French presidential candidate Francois Fillon has taken back a promise to quit the race if placed under formal investigation, reports BBC News.
Mr Fillon's campaign has been dogged by claims, which he denies, that his wife and two of his children were paid for non-existent parliamentary work.
While an initial investigation is already under way, a decision on a more formal probe has yet to be made.
"I am the candidate and I will continue until victory," he said.
"The closer we get to the date of the election, the more scandalous it would be to deny the Right and the Centre of a candidate," he told Le Figaro, adding that he had hoped a decision would have been taken sooner.
The first round of the election will be held on April 23rd, with the second round run-off between two candidates two weeks later.
On 26 January, he had told the TF1 TV channel that "the only thing that would prevent me from being a candidate is if my honour was tainted, if I was placed under examination".
While France's financial prosecutor decided to keep an initial investigation open on Thursday, the decision to launch a more formal probe would need to be taken by a magistrate. It could take months or years to reach that point.
Media reports say Mr Fillon's Welsh-born wife Penelope earned 831,400 euros as her husband's parliamentary assistant between 1998 and 2012, and questioned how much work she had done.

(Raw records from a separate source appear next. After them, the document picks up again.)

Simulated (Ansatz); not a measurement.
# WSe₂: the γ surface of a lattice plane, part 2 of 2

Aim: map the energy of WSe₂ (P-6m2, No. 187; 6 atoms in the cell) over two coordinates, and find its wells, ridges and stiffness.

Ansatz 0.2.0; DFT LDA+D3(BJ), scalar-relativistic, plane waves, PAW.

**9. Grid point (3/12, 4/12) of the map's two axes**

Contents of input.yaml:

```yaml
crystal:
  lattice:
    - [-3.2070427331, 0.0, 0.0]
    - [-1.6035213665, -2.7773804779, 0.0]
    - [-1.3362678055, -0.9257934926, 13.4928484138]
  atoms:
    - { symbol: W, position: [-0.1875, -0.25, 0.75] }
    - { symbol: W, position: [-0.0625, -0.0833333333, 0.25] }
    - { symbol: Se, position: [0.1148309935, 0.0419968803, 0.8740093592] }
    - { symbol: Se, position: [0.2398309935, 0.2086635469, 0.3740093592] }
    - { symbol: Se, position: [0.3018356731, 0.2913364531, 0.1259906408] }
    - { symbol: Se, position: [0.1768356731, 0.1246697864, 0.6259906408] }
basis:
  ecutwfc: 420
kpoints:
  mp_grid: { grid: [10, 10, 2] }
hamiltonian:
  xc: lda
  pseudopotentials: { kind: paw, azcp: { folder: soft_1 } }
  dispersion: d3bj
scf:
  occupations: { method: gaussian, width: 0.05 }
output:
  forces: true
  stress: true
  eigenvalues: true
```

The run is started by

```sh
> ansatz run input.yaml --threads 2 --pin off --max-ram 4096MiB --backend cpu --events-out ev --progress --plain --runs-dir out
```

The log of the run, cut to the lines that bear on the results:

It subsequently emerged that Mr Fillon had hired two of his children to act as lawyers, paying them 84,000 euros between 2005 and 2007 - when they were students.
In early February, he said that although what he had done was legal, French people no longer accepted the practice and that he had made a "mistake".
The controversy has hit Mr Fillon in the polls, with one new survey by Ifop for three French media outlets on Friday suggesting he is neck-and-neck with centrist candidate Emmanuel Macron.